Assembly election results - BJP's Super Sunday: 4-0
The BJP has won absolute majority in Rajasthan and Madhya Pradesh and is the single-largest party though shy of a clear majority in Delhi, where Arvind Kejriwal's Aam Aadmi Party has ensured, in a stunning debut, that the ruling Congress stands decimated.
In Chhattisgarh, the BJP and the Congress ran neck and neck all day. But a late evening surge helped the BJP end up with a clear majority. With this, it wrapped up the day 4-0.
The Congress's bruising defeat underlines the struggle it will face to cling to power in the national election due by May. It has led the central government for two terms and is facing widespread voter anger over corruption, slowing growth and stubborn inflation.
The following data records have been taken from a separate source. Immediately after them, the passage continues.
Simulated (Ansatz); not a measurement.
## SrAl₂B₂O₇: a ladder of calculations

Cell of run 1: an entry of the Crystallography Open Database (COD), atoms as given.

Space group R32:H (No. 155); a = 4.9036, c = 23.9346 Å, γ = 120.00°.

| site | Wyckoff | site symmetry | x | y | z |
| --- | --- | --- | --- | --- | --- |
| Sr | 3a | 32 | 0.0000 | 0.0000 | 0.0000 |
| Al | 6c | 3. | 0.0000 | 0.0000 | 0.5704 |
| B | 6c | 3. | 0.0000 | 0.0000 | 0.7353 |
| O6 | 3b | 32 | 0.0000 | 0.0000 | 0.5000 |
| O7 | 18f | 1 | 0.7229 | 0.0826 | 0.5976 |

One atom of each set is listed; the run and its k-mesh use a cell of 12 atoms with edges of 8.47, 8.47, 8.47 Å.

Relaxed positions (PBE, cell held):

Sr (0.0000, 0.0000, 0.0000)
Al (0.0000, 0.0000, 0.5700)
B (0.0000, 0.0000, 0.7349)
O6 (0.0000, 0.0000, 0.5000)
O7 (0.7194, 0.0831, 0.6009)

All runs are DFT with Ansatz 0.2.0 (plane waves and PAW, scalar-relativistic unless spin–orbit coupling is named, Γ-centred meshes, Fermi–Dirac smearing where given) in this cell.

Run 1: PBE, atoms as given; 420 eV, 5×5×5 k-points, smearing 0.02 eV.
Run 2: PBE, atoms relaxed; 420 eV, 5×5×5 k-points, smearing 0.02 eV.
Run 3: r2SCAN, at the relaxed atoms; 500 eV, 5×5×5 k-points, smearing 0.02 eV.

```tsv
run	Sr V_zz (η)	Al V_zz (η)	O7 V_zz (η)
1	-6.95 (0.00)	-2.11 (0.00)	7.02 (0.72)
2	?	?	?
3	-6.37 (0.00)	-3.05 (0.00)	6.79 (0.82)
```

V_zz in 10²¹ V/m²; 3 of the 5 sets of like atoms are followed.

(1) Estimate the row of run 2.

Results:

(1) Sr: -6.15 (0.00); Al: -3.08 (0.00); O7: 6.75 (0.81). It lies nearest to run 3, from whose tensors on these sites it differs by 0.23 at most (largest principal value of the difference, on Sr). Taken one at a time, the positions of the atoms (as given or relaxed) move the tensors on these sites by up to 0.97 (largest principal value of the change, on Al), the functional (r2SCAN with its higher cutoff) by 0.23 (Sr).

Congress president Sonia Gandhi accepted the result "with humility" and prescribed "deep introspection" for her party. The BJP's Rajnath Singh said the result was an emphatic rejection of the Congress.
"The Congress's tally of seats in all four states put together is less than the BJP's seats in either Rajasthan or Madhya Pradesh," he noted.
In Rajasthan, the BJP's Vasundhara Raje will be Chief Minister, having evicted the Congress's Ashok Gehlot with one of the most outstanding electoral performances of recent times, winning 162 seats of the state's 200 seats.
In Madhya Pradesh, Shivraj Singh Chouhan bettered his own performance of last time and won 165 of the 230 seats and a third straight term as Chief Minister.
In Delhi, the Aam Aadmi Party is the big story. It ended the day with 28 seats, just four short of the BJP's 32. Delhi has 70 assembly seats. Arvind Kejriwal has defeated three-time chief minister Sheila Dikshit in her constituency, New Delhi, by an enormous margin.
The Congress's Rahul Gandhi acknowledged that there was a lesson to be learnt from the Aam Aadmi Party phenomenon.